Tuesday, August 02, 2011

He Was Not The Fool

The Economic Policy Institute, condemning the economic impact of the debt agreement signed by the President on Monday, has found "Applying conventional multipliers, the reduction of $30.5 billion in calendar year 2012 would reduce GDP by 0.3%, and result in roughly 323,000 fewer jobs."

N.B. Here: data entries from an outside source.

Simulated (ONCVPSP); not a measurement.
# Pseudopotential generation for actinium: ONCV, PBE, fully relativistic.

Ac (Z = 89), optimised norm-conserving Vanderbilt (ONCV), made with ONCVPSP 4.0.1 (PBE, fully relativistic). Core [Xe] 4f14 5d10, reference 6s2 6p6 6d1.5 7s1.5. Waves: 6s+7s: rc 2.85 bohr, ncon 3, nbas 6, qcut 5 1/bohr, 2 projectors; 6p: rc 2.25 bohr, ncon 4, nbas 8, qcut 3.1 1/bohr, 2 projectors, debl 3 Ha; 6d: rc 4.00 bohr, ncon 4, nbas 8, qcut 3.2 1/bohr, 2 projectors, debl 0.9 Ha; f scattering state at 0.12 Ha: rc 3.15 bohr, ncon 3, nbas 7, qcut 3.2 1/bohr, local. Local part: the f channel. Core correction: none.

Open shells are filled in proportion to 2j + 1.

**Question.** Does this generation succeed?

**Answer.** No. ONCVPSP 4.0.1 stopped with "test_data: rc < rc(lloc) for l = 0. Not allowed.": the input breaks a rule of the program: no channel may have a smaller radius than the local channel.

The likelihood that a deal significantly reducing spending will abort the already anemic recovery probably has been a major theme of Paul Krugman, never a customer of Barack Obama Kool-Aid, the past 6-8 weeks. On Sunday, he noted that cutting spending is unlikely to reduce further interest rates on federal spending, which already are extremely low. Discouraged by the President's apparent fondness for capitulation, Krugman added

In fact, Republicans will surely be emboldened by the way Mr. Obama keeps folding in the face of their threats. He surrendered last December, extending all the Bush tax cuts; he surrendered in the spring when they threatened to shut down the government; and he has now surrendered on a grand scale to raw extortion over the debt ceiling. Maybe it’s just me, but I see a pattern here.

We leave for another time consideration of whether Barack Obama is in fact The Worst Negotiator Ever or intentionally has taken a cleaver to the New Deal, as Glenn Greenwald believes. Brad Friedman (bradblog.com), who approvingly links to Krugman's article, notes that the Obama Style was evident from the actions of Senator Obama, who (as his post at the time described) in early 2007 told the Associated Press

that he believes Senate Democrats will vote to fund the Iraq War without withdrawal timelines if Bush vetoes the currently pending spending bills as he's promised to do.

Presuming he's been accurately quoted by AP (not necessarily always a safe bet), this means Obama was willing to show his hand and, essentially, give permission to Bush to go ahead and veto the bill without consequences. Brilliantly done.

If we ever need to negotiate for anything, remind us to not call on Obama to represent us.

Friedman observes "What was clear to us as long ago as 2007 was that Obama was the worst. negotiator. ever and now "has done almost precisely as he projected he would 4 years ago when we pointed it out, so that we could 'get a sense of how the next president will make decisions,' as Senator Obama then explained.

And appropriately, given all that has since transpired: Mr. Obama's statement to the AP was given on April 1, 2007- April Fool's Day.